On Wed, 2008-07-09 at 06:00 -0700, Jim WA9YSD wrote:
> Some people like but radios cause they look for the one that operates well
> and has a nice feel to it or how it looks or what ever.
> I have gone through 6 different tuners and used a bunch more along with
> home brews over the years and built two of my own. Each one has its own
> feel, looks and operating characteristics. One I built that came out
> of the ARRL Hand Book.
> I do not like one that if you just tap on the knob that adjusts the
> caps the tuning needs to be readjusted. Ground conditions change and
> a daily basis and you need to tweak settings all the time. Roller
> inductors so tight that you need a crank handle to turn it and not
> a figure knob to spin it. Or a roller inductor that when you just
> tap on the knob the tuning needs to be readjusted
A roller inductor depends on pressure of the roller on the coil turns
for that connection. When the pressure is low, the contact gets dirty,
and so gets scratchy while tuning receive or transmit though it shows
first on receive. Stiff roller coils sometimes get that stiffness from
roller pressure (often wedging between coil turns), though they could
just be in need of lubrication of the bearings.

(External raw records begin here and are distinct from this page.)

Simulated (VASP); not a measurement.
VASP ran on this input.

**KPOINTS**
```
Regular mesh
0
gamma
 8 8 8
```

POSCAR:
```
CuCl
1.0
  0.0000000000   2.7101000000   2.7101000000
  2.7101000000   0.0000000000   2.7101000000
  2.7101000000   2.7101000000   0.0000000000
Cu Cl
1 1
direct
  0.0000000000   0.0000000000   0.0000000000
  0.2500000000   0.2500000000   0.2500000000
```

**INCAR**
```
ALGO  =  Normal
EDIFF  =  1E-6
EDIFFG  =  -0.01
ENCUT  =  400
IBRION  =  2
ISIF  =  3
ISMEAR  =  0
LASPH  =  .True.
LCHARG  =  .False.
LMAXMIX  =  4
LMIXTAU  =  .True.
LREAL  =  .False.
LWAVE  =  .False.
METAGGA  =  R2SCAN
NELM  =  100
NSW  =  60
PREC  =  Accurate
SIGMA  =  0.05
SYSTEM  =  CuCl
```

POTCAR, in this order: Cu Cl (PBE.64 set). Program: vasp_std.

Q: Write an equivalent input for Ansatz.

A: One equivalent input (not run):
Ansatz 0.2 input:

> I like a roller inductor when I spin the dial it moves at least a
> half a turn when I stop.
To me that's too loose tending to get noisy early.
> Some tuners are broad band, while others are narrow. Some have a bit more
> band width
Some of that depends on the tuner circuit, the choice of reactances for
a particular load and some of that depends entirely on the load, a
highly reactive load tends to demand a high loaded Q in the tuner and so
> I have yet to see a consumer tuner sold that indicates or automatically
> finds that SWEET SPOT so you need to do minimal or no tuning at all
> when changing from SSB to CW portion of the band or just changing bands
> when using the same antenna with minimal tuning.
That is quite true of all tuners except the L match. Most auto tuners
are L matches.
> One of the things I like about the Ten-Tec 253 Auto Tuner is that
> it finds the lowest SWR at the proper Q.
> I have not learned how to find the proper minimal SWR at the proper
> Q with a manual tuner. It was all ways trial and error. For the
> most part I start with the caps at mid range, roller inductor 3
> turns off the bottom, and work from there.
IF the receiver works best with a 50 ohm source, one can get a start by
peaking a received signal or just antenna noise. SWR checking with noise
bridge (tuner tuner) or transmitter always seems pickier and ends up
with a tuning a bit away from that received peak.
Probably the optimum insertion loss/wider bandwidth condition on a T
match is the match that uses the greatest inductance and least
capacitance for the lowest loaded Q. Most of stop tuning once we get a
match and don't search for alternatives.